The Lost Boys (1978/BBC)
Picture: C
Sound: C+ Extras: C Episodes: B
In the midst and hopefully the tale end of a bunch of
posers trying to be hip by jumping on the pseudo-artistic, pseudo-intellectual
“Peter Pan Bandwagon” in TV and feature production, the release of Rodney
Bennett’s J.M. Barrie TV mini-series The Lost Boys is very welcome. It takes a hard, real, deep, honest, mature,
adult, serious look at Barrie without infantile reductionisms about him and the
cast of the great Ian Holm as Barrie only furthers that end. Running just over 4.5 hours, it covers the
relationships he had with his friends and family.
Most important, it shows that the man was not trying to be
a child or stay a child like so many dippy happy, feel-good fantasy productions
that are never sincere or for real. We
also see his marriage in trouble and the kind of creative struggles that come
with real thinkers like Barrie and not posers who are living in a fantasy world
that has to do more with their egos than anything else. Holm nails the role and the rest of the cast
is pretty solid too. Don’t settle for
the current cycle of silliness. If you
like Barrie and his work, see this British production instead.

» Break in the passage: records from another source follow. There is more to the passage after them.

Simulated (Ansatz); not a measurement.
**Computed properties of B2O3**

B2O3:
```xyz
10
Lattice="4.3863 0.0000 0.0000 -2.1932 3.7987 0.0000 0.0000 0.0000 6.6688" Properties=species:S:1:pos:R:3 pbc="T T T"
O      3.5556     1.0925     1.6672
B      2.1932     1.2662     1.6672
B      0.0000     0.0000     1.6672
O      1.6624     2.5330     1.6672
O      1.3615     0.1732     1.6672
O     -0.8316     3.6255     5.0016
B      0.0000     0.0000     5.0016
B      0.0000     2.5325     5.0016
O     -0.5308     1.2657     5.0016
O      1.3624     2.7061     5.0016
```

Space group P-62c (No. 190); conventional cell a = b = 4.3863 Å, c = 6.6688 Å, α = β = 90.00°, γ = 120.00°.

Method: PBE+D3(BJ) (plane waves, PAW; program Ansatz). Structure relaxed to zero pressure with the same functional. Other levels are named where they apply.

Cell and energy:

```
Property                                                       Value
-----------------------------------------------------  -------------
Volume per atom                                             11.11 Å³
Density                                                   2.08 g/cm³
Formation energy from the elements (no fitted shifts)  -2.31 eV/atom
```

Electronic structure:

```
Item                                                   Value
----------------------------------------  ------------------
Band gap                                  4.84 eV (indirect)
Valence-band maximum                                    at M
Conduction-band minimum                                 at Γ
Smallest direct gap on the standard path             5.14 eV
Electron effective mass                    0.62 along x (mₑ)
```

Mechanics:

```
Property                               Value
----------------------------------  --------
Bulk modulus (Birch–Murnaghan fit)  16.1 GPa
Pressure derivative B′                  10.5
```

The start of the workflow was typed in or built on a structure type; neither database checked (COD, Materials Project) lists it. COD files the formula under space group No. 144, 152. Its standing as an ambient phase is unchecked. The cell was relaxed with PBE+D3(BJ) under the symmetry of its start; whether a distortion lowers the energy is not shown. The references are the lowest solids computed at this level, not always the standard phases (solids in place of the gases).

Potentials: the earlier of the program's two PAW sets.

The 1.33 X 1 image shows its age as it was shot on older professional
analog PAL video. That means you have
imperfections throughout and there is a bit of softness having far more to do
with the master tape than Acorn’s high quality transfer. The Dolby Digital 2.0 Mono fares a little
better despite also showing its age, while the Dudley Simpson score is not
bad. Stills and an interview with
teleplay writer Andrew Birkin are the only extras.